Hi to all.
I need to transform a sine wave to a square wave to be counted by a micro. The supply voltage can be 5V or 12V
The sine wave is variable from 0.5V peak-to-peak to 50V peak-to-peak, maximum frequency 50 kHz.

At the begin I started to play with a comparator LM311, after I made a circuit with a BC547 as switch and some resistors to work in the saturation zone, and all is OK: with low voltage sine wave from 0,65V p-p to 1,5V p-p, I read the 5V square wave on the BJT collector.

My problem is that the circuit should manage also voltage more than 1,5 V, up to 50 Volt p-p.
In fact now I calculated the base resistor with a reference of 1,5V at the input and the related base current. On the other hand if I would calculate the base resistor for 50 volt, then when the sine wave is 1 volt p-p maybe the base current is not enough to bring in saturation the transistor.
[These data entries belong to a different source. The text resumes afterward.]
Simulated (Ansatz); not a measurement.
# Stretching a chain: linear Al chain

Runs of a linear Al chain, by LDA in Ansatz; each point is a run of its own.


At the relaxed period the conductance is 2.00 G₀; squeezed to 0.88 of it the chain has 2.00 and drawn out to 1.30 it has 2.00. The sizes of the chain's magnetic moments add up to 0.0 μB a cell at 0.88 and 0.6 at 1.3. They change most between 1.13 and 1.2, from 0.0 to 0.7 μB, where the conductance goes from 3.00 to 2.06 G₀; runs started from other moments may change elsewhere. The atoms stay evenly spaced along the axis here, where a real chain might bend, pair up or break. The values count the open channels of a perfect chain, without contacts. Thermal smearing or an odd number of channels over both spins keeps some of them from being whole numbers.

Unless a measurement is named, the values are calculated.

Until now I solved half problem clamping with two diodes (one to ground and one to +5) the base maximum voltage to -0.7 (on the lower sine) and +5.5 (on the upper sine) when the sine voltage is>5V.

Any idea?
Thanks a lot.

 

Hi to all.
I need to transform a sine wave to a square wave to be counted by a micro. The supply voltage can be 5V or 12V
The sine wave is variable from 0.5V peak-to-peak to 50V peak-to-peak, maximum frequency 50 kHz.

At the begin I started to play with a comparator LM311, after I made a circuit with a BC547 as switch and some resistors to work in the saturation zone, and all is OK: with low voltage sine wave from 0,65V p-p to 1,5V p-p, I read the 5V square wave on the BJT collector.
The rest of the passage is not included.